EUROPE - Production Issue

Incident Report for Kili

Postmortem

Production issue February 12th, 2025 

Summary: 

On February 12, 2025, at approximately 1:25 PM UTC, the platform became unresponsive due to a high number of transactions caused by an updatePropertiesInAssets operation on many assets. This excessive transaction load made the backend unresponsive, impacting users.

The incident was declared at 1:25 PM UTC and stability was restored at 2:16 PM UTC, resulting in 51 minutes of customer impact. Full resolution was completed at 7:03 PM UTC, with a total resolution time of 5 hours and 38 minutes.

Incident Timeline: 

Incident Detection

Time: 1:23 PM  UTC

Description: Platform unavailability is detected internally 

Incident Declaration

Time: 1:25  PM UTC

Description:  Application unresponsiveness incident open on the Status page 

Customer Impact Start

Time: 1:25 PM UTC

Description: The application became unresponsive for users.

Stable State Achieved

Time: 2:16 PM UTC

Description: Mitigation efforts restored application responsiveness, and the system was declared stable. The time to mitigate was 51 minutes.

Customer Impact End

Time: 2:16 PM UTC

Description: The application became responsive for users. Users were informed that the services were back to normal.

Issue Identified

Time: 4:22 UTC

Description: The root cause of the issue was identified, and the team started implementing a fix.

Resolution

Time: 7:03 PM UTC

Description: The underlying issue was fully resolved, and all systems were confirmed to be fully operational. The time to resolution was 5 hours and 38 minutes.

End-User Impact: 

The application was unresponsive for users for 51 minutes, from February 12, 2025, 1:25 PM UTC to February 12, 2025, 2:16 PM UTC.

What caused the incident?

An `updatePropertiesInAssets` operation with a large number of assets resulted in an excessive number of blocked transactions. This overloaded the backend, making it unresponsive.

Corrective elements put in place to ensure that this does not happen again

We optimized transaction handling to prevent these transactions to be blocked and so on, from overloading the backend.
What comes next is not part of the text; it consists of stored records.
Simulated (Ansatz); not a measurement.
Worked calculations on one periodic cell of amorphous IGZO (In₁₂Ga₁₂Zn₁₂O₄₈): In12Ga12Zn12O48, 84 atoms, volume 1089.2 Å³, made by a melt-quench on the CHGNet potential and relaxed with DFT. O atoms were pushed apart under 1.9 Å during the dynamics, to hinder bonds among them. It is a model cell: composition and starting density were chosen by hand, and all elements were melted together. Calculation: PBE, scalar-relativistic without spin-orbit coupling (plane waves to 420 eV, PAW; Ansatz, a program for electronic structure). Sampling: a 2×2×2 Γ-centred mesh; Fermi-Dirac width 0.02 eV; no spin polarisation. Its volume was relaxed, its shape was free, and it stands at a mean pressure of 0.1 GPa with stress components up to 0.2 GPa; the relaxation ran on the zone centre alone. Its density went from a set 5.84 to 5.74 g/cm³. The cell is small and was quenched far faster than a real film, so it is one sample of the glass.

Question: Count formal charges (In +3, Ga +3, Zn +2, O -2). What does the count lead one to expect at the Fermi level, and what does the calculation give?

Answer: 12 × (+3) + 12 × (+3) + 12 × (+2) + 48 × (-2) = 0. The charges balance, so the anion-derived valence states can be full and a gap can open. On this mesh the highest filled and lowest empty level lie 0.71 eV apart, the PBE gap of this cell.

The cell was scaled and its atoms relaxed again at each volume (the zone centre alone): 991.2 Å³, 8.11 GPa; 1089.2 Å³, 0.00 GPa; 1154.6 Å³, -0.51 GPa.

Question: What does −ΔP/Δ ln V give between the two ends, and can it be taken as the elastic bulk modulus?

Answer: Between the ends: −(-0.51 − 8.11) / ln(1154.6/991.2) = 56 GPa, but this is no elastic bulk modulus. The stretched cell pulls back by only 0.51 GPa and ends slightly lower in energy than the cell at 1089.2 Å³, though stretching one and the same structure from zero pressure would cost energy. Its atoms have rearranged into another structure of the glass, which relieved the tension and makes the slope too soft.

We sincerely apologize for the inconvenience caused by this incident. Our team is committed to improving system reliability.

Thank you for your patience and understanding,

Kili Team

Posted Feb 17, 2025 - 13:43 UTC

Resolved

This incident has been resolved.
Posted Feb 12, 2025 - 19:07 UTC

Monitoring

A fix has been implemented and we are monitoring the results.
Posted Feb 12, 2025 - 19:06 UTC

Update

We are continuing to work on a fix for this issue.
Posted Feb 12, 2025 - 16:33 UTC

Identified

The issue has been identified and a fix is being implemented.
Posted Feb 12, 2025 - 14:29 UTC

Investigating

We are currently investigating this issue.
Posted Feb 12, 2025 - 13:40 UTC

Update

We are continuing to monitor for any further issues.
Posted Feb 12, 2025 - 13:31 UTC

Monitoring

A fix has been implemented and we are monitoring the results.
Posted Feb 12, 2025 - 13:31 UTC

Investigating

Dear all,

We inform you that we are currently experiencing a production incident that is impacting our services.
We apologize for any inconvenience this may have caused.

We are working diligently to resolve this issue and restore our services as soon as possible. We will continue to provide updates on our status page https://status.kili-technology.com/

Thank you for your understanding and patience during this time.

Sincerely,

Kili Support Team
Posted Feb 12, 2025 - 13:25 UTC
This incident affected: Europe (Europe - Kili Frontend).